Emotions stirred by kinetic art

WINDY CITY: Sculptor Konstantin Dimopoulos and Aratoi Foundation's Mena Antonio with the new sculpture Windgrass, at Clifford Square in Featherston. The six to eight-metre-tall rods move and clatter in the wind. PHOTO/TESSA JOHNSTONE
WINDY CITY: Sculptor Konstantin Dimopoulos and Aratoi Foundation's Mena Antonio with the new sculpture Windgrass, at Clifford Square in Featherston. The six to eight-metre-tall rods move and clatter in the wind. PHOTO/TESSA JOHNSTONE

Featherston's $40,000 kinetic sculpture Windgrass is now up and open to the elements.

Artist Konstatin Dimopoulos has been in Featherston this week installing the work, made up of steel rods between six and eight metres high.
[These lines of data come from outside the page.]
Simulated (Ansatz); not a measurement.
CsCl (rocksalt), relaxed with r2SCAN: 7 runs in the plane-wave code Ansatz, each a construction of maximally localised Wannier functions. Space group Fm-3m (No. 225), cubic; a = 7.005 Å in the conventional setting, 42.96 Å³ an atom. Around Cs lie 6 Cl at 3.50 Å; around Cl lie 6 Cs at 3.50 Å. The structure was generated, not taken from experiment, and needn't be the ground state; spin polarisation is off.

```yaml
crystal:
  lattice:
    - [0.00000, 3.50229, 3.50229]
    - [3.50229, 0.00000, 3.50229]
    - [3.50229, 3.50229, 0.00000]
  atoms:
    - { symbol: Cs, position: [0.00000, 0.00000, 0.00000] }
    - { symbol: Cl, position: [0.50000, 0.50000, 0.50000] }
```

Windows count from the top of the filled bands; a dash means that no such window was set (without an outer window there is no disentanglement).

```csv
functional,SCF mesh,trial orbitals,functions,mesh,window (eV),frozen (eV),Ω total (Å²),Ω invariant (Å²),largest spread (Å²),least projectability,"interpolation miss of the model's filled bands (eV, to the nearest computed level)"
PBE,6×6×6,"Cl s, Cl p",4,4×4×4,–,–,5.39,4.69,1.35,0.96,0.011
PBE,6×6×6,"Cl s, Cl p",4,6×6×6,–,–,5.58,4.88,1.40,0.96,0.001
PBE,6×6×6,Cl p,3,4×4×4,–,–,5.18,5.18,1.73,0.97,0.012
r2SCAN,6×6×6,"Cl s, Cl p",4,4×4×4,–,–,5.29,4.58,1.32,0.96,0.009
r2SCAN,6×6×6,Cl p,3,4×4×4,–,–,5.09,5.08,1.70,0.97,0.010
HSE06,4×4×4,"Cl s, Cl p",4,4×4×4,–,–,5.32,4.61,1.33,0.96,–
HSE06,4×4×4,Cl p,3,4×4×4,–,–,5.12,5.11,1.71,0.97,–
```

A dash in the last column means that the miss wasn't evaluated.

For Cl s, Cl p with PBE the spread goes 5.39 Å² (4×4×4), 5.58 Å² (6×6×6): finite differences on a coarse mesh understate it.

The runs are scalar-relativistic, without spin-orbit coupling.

The work was paid for by the Aratoi Foundation, which is fundraising for and planning sculptures for Carterton and other South Wairarapa towns.

Mr Dimopoulos said several people had come to discuss the artwork while he installed it and, from the variety of reactions he knows he cannot please everyone.

"Everyone brings their own baggage to sculpture. Sculpture to me is harmonising the space with the landscape and the architecture. My work is a success if I can get people to slow down enough to turn their head."

Mr Dimopoulos said a public sculpture could often be like an alien landing in the community.

Despite concerns from some onlookers that the sculpture would need a security fence around it to stop vandalism, Mr Dimopoulos is not worried.

He said although no work was vandalproof, installations in Gisborne, Palmerston North, Wellington and in the United States had never been touched.

The materials were strong and should withstand Featherston's notorious wind.

Windgrass is the tallest work Mr Dimopoulos has ever produced, and also the first to use a new colour system that allows him to create patterns with the rods.

The sculpture's rods are yellow, tipped with an ochre red, and Mr Dimopoulos said together with the movement and noise of the rods they symbolised the Wairarapa coast's bullrushes.

It will be lit with white light at night, which Dimopoulos said would look like a warm fire building up.

Aratoi Foundation's Mena Antonio said from her perspective a response to the installation was neither positive nor negative - just as long as there was a response.

"People's interaction is actually the most important element of it all."

The work was to be officially opened today at 11am, and is at Clifford Square opposite the Featherston Library.